NV Triton inference server’s concurrent execution

What is concurrent execution?

Nvidia’s Triton is one of the popular inference engines used for GPU inference. GPUs are commonly used for scenarios that require low-latency inference for transformer models. Triton supports concurrent execution of model instances. More instances mean more parallel executions and should improve overall inference throughput as a result!

Fig: Triton loading multi-instances of multiple models per GPU.

When multiple requests for the same model arrive simultaneously, Triton schedules them based on the number of instances allowed for that model. If the model is configured to allow N instances, the first N inference requests are immediately executed in parallel. Any additional requests must wait until one of these executions is completed. Note that the request can be a batch of examples if the model supports batching.

So, more instances => better throughput & latency ?

Here, comes a caveat: increasing the number of instances doesn’t necessarily lead to an improvement in throughput.

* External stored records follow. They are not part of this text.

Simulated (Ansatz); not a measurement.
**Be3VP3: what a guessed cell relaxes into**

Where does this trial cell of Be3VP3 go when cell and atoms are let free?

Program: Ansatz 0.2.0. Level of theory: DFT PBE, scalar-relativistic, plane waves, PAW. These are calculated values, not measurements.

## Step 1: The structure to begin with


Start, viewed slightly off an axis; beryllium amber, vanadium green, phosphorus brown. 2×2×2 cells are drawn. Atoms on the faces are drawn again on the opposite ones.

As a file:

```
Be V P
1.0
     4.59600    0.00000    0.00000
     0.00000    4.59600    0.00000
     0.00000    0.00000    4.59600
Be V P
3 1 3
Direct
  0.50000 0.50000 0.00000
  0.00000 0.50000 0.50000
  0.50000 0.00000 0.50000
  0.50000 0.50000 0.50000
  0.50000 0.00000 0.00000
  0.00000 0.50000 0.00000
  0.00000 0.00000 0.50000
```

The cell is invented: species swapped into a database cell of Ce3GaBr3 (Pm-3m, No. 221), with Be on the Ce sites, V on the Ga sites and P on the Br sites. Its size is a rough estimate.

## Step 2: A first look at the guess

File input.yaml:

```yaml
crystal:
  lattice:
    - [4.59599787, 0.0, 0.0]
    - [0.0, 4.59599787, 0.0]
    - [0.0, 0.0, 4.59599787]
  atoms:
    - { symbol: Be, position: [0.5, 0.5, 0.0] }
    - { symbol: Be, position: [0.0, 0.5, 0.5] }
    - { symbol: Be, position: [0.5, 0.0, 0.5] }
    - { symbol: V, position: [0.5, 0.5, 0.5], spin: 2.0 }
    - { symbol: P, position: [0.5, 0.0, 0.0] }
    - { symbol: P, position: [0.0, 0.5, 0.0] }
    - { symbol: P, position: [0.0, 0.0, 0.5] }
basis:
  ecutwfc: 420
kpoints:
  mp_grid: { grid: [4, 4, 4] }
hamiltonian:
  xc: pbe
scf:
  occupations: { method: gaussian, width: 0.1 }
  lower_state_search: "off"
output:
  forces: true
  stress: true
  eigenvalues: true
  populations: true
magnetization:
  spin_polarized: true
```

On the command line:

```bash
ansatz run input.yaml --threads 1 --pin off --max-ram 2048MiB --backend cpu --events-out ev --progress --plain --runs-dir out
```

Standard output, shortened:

While trying to improve inference throughput/latency through concurrent execution, one must study the impact on the following variables:

1. GPU memory
2. GPU utilization
3. GPU memcpy utilization
4. Throughput vs Latency

GPU memory: Triton architecture supports loading multiple instances of single or multiple models in GPU memory for concurrent execution. Triton uses a different CUDA stream per instance to achieve partial memory isolation within a single GPU. Partial memory isolation also means that inference of one model can impact inference of other models loaded in the memory. The A100 / H100 GPUs support Multi-instance GPUs (MIG) where a GPU can be sliced into several GPUs (7) each having its own memory and physical isolation.

GPU utilization: If the GPU cores are already fully utilized running one instance of the model, it doesn’t have spare capacity to run another instance. Instead, the two instances share the same GPU cores, each performing at about 50%. So, increasing instances might not increase GPU utilization and (throughput, latency)

GPU memcpy utilization: To do inference on GPU, the tensors have to be copied from CPU -> GPU. If the data copy cannot be fast enough or CPU processing is slow, it is bottlenecked on CPU. GPU memcpy bandwidth is available as a GPU monitor and a saturation might indicate that increasing instances won’t have much of an effect. Similarly, data processing (e.g : tokenizer) instances on CPU should be increased to feed the model instances on GPU without delay.

Throughput vs Latency: Increasing batch size improves GPU utilization and inference throughput but beyond a point, it starts degrading end to end latency.

Key takeaway:
Concurrent execution of model instances can improve inference performance in most setups. It is important to understand the variables as mentioned above to debug or squeeze in more performance.